Theatre Royal Stratford East has announced that in 2015 it will open an additional, temporary theatre on the opposite side of Gerry Raffles Square.

With an estimated lifespan of 10 years, the Red Crate promises to double the number of theatrical performances available in Stratford.

Described as ‘groundbreaking’ by London’s Mayor Boris Johnson, the eco-friendly building will ‘enhance Stratford’s cultural offer’, adding to East London’s ‘burgeoning cultural quarter’ by creating a vibrant destination to boost the night time economy.

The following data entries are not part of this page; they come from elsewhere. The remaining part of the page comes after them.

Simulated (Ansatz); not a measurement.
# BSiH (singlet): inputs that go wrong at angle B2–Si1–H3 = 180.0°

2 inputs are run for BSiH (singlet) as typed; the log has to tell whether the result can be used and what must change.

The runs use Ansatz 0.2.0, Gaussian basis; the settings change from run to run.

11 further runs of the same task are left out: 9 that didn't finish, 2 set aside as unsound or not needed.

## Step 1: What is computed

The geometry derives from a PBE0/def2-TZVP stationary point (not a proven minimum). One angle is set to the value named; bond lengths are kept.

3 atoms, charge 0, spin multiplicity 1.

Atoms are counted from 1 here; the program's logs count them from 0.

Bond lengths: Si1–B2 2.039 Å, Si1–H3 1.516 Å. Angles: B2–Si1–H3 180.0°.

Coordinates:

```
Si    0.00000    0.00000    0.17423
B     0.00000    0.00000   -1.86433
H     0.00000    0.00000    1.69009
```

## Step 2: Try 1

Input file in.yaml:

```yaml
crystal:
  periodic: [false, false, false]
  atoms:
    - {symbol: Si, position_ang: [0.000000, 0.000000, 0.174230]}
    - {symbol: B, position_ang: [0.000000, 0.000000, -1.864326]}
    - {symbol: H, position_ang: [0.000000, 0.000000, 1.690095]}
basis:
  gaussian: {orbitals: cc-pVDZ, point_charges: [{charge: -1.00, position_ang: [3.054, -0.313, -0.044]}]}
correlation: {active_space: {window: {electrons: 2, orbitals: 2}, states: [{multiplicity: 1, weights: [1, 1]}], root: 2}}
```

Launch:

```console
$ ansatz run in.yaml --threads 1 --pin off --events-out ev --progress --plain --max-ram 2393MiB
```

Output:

But who will be in the audience?

Will the Red Crate appeal mainly to upmarket incomers into what is still, more than two years after London 2012, one of the largest regeneration areas in Europe? Or will it stay true to the legacy of Joan Littlewood, born 100 years ago this year, who formed Theatre Workshop and established it in the previously derelict Theatre Royal in Stratford in 1953, in order to offer genuinely popular theatre to the largely working class population of East London.

It would be odd if Joan Littlewood and her company had put up with all kinds of hardships, including sleeping in its dingy dressing rooms while they redecorated the Theatre Royal, only for the new addition to their theatre to be colonised 60 years later by the up and coming middle classes.

Or perhaps there will no such stratification. It would be good if the Red Crate could extend the role of theatre as a great leveller, bringing both rich and poor to the same imaginative re-telling of human experience.